West Coast lighthouse artist Leonard Burton will exhibit work at Wright's Custom Framing and Art Supplies for the months of June and July.
He will be showing several original oil paintings and framed prints as well as wood lighthouse items.
When asked why he paints lighthouses, Burton replied, "I enjoy painting scenery and structure and the two seemed to go together."
He painted a variety of subjects; Violet, his wife, suggested he concentrate on a series, so he chose West Coast lighthouses. He has painted 25 of them, from Old Point Loma in San Diego to North Head in Washington.
Angel's Gate Lighthouse in Los Angeles Harbor was the first one painted out of 20 different ones. St. George Reef Lighthouse has been the most popular with six different renditions, two of which were commissions. Oregon Coast Magazine featured St. George in an issue and used one of his pieces in the article.
He concentrated just on West Coast lighthouses because there were more East Coast ones available and the West Coast ones are different in design. The Point Arena lighthouse is a good example. It was damaged in the 1906 earthquake. The person who rebuilt it was a smoke stack builder so now it looks like a big smoke stack.It originally was similar to Pigeon Point Light.
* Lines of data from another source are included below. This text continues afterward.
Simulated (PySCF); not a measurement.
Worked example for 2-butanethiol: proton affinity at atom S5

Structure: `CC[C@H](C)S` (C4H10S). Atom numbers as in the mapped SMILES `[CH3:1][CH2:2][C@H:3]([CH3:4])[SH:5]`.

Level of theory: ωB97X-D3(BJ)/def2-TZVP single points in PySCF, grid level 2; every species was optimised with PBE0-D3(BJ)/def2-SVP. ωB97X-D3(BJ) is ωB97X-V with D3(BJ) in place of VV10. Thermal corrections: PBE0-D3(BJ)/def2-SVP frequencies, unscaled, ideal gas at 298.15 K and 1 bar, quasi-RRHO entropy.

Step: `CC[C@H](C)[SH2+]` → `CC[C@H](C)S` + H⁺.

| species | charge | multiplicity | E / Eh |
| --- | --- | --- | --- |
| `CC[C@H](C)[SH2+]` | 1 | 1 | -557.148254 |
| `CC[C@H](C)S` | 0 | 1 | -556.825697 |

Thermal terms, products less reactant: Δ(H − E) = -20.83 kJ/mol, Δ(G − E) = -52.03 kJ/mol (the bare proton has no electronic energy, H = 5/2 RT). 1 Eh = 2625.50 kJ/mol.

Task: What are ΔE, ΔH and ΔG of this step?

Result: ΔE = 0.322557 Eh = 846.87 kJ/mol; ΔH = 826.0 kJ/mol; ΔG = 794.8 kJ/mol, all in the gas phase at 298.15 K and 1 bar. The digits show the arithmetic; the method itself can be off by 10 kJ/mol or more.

Over the years many of the sentries of the sea have been decommissioned and are now in the hands of historical societies. The region is fortunate to have several of these lights within a couple hours drive - Coquille River in Bandon, Cape Blanco in Sixes and Battery Point in Crescent City.The Fresnel lens from the St. George light can be seen in the Del Norte County Historical Society Museum in Crescent City.
Lighthouses are what brought Len and Violet to the Pacific Northwest. They traveled up and down the coast taking photos for Len to later paint on canvas.
Len will be at Wright's for the June Second Saturday Art Walk today (June 8) from 4 to 7 p.m. and said he will be happy to answer questions and share his information about lighthouses.